The principles of forest gardening

I want as many people as possible to plant forest gardens and having done so to be able to interact with them in a sensitive and appropriate manner.  However forest gardens are unlike any other gardens and cannot be ‘gardened’ in the conventional sense.  You need to understand the ecology that governs their operation and to integrate your own actions into that ecology.

When I began forest gardening it was the ecological understandings of Dave Jacke and Eric Toensmeier in their two volumes of ‘Edible Forest Gardens’ and Masanobu Fukuoka’s ‘method’ of natural farming that enabled me to interact with my garden in a sensitive and appropriate way.  But for their invaluable guidance I would have been floundering I am sure.  After a number of years I realised that I was acting in a sort of intuitive way in the garden, but that below that apparent intuition was (probably) a set of guiding principles.  I set out to uncover these and sought to get beneath the surface of how I interact with my garden and how I have learned to do what I do.   Eventually I arrirved at a set of interconnected principles that all also relate directly back to the ecology of forest gardens.

The first four principles below are the fundamental principles undergirding why and how a forest garden is (and remains) a fertile, low maintenance, productive and resilient edible landscape.  They are described in one form or another in forest gardening literature.  The other eight principles are my own derivations from my experience of forest gardening and represent a summary of my findings.  They are but a small fraction of my thinking and writing to date, the bulk of which is focussed on writing a book about the subject, seeking to explain carefully and thoughtfully exactly how experience led me to this point.  So whilst I continue working on that here is a summary and very brief explanation of my understanding the principles of forest gardening.
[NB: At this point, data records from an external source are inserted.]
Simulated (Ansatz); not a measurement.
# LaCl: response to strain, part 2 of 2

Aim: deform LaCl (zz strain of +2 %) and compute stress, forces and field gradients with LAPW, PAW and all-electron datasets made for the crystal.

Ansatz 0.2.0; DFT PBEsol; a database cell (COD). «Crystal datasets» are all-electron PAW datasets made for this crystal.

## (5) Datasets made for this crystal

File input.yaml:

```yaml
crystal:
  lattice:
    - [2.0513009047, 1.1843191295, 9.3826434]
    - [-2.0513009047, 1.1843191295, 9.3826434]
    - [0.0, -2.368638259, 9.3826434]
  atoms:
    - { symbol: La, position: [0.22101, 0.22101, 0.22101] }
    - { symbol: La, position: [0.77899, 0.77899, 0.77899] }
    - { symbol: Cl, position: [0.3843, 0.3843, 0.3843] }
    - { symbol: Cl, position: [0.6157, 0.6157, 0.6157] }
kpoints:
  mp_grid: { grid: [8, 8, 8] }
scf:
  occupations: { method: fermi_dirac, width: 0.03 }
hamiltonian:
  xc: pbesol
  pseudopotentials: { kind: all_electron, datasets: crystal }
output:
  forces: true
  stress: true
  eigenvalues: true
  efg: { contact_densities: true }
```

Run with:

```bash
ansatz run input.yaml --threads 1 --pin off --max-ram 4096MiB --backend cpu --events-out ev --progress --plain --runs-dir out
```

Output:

Fundamental principles of forest gardens

  1. The greater the biodiversity in the forest garden the more resilient and healthy it is.
  2. Plant material (biomass) accumulating in the soil increases soil fertility.
  3. Permanent plantings of perennials ensure a healthy underground soil system.
  4. Biodiversity, biomass and perennial planting are the foundations of health and fertility in the forest garden ecosystem which in turn are the foundation of abundance.

Principles of forest gardening

  1. The forest gardener and their own needs is an integral part of the forest garden ecosystem.
  2. Forest gardeners need to challenge their assumptions and the conventions and ‘rules’ they have learned in other contexts and instead to trust nature.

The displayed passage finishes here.